The passage comes from the 36th day of a story which extends over 66 days (allegedly written down by its narrator, Alphonse van Worden, in 1769, thirty years after the events described, and then sealed in an iron box form which it is extracted by a French soldier at the siege of Saragossa in 1809). 3 and 6 make nine, another number of mystic efficacy (three trinities, etc. etc.)

Hard to say what it all means (if anything), but suffice it to say that mysteries are all around us ... I hope all these omens promise good fortune and not bad. Not for nothing did I put down my religion as "irrational superstition" in the last census!



Friday, March 12, 2010

The Sleep of Reason



We work in the dark – we do what we can – we give what we have. … The rest is the madness of art.

– Henry James, “The Middle Years,”
Complete Stories 1892-1898, ed. David Bromwich and John Hollander (New York: Library of America, 1996) 354.


In 1781, Francisco Goya was asked to provide a group of frescoes for the refurbishment of the cathedral in Saragossa, his home town. The commission, which came to him through his father-in-law, the then far better-known painter Francisco Bayeu, proved to be a bit of a headache from the first.

At 35, Goya had already earned himself a solid reputation in the capital, Madrid. Discovering just how much of a nobody he still was to the folks at home can hardly have been a comfortable experience, and when the "licentiousness" of his designs for the four cardinal virtues (Faith, Fortitude, Charity and Patience) was criticized by the cathedral authorities, he responded with an immense document detailing his intentions as an artist and his disdain for their ill-informed views (most cutting of all, perhaps, was the suggestion that his father-in-law "correct" his anatomy and choice of colours).
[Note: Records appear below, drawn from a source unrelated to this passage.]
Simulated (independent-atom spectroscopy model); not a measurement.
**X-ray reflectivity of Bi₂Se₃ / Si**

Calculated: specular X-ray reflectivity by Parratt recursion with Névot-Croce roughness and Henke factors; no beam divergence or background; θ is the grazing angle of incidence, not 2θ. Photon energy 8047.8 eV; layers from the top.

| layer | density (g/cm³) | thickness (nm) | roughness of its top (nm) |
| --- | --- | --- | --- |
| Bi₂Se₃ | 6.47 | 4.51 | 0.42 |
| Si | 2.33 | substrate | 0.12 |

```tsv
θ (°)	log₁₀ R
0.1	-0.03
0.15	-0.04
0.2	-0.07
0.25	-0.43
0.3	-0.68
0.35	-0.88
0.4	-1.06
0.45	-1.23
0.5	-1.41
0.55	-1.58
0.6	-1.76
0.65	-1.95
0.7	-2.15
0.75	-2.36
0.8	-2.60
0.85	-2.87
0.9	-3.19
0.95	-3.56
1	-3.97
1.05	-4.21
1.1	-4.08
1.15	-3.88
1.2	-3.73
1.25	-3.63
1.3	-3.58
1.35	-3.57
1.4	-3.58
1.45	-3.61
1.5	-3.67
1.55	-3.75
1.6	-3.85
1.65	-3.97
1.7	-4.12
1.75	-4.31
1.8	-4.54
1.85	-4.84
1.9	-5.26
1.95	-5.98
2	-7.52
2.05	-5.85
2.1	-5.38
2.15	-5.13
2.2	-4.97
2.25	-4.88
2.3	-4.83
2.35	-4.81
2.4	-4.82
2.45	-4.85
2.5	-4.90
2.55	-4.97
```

This letter could be seen as the birth-cry of the Romantic Artist, at odds with his time and convinced that his only duty was to listen to the promptings of a higher voice. It's the threat to his own livelihood that Goya begins with, though:

a master's reputation is a thing of great delicacy: his very subsistence depends upon it, and once darkened by some cloud his whole fortune may be destroyed ...

- Goya: A Life in Letters. Ed. Sarah Symmons.
Trans. Philip Troutman (London: Pimlico, 2004): 103.


He goes on to denounce the general frivolity and ignorance of those making the complaints:

after his professional work was presented for public examination at the unveiling of the paintings in the Cathedral of Our Lady of El Pilar, his attention was drawn to a certain group of people whom he overhead seeking to criticise his work and whose intention was clearly not inspired by any impartial criticism, or at least had nothing to do with the art of painting, which alone is relevant to just criticism of his work.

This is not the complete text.